Sometimes it’s still hard for me to believe that I’m a novelist. Some might say that I took the easy path by self-publishing, and to be honest, there have been times when I’ve thought that myself. But, why not self-publish? I’m not looking for prestige, fame, or tons of money (though all of that would be nice). I’m looking to express myself through my writing and to share my stories with readers. Self-publishing allows me to do that.
I took an early retirement from a successful career as a librarian and, I’m sure like many others before me, found myself with a lot of spare time. It wasn’t until the end of my fifth year of retirement, after working part-time for a while and unsuccessfully trying to develop serious hobbies, that I began to write. Five months later, the first draft of a novel was completed. Then it took another two years to rewrite and edit it, during which time I also made unsuccessful efforts to find a publisher and an agent. Ultimately, I self-published because it was the quickest way to get my work out to readers. At my age, I didn’t want to take a chance that my novel might not get published until I was eighty years old (if I’m lucky enough to live that long).

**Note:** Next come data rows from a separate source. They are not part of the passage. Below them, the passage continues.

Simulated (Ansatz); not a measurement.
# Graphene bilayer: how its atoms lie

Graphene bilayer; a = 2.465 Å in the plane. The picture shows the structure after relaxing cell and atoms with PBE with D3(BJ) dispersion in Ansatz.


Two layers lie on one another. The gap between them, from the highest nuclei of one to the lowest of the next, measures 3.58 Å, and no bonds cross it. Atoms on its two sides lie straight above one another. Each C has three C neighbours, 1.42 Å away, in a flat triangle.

The novel is titled My Doormat Days, and it is the coming-of-age story of a young Latina. I was inspired to write the book partly because of my own experiences dealing with issues of self-confidence and self-esteem, which are topics to which many readers can relate. I also was inspired to write it because I wanted to tell a story of an average, non-stereotypical Latina, a character that is not often depicted in mainstream fiction. I’m proud of the book, but now I’m dealing with the unpleasant side of writing, marketing one’s work. If you’ve ever written a book, you know what I’m talking about. One cannot write a novel, or any book, make it available on Amazon, and then expect it to sell itself. That just isn’t going to happen. In future posts, I’ll write more about marketing.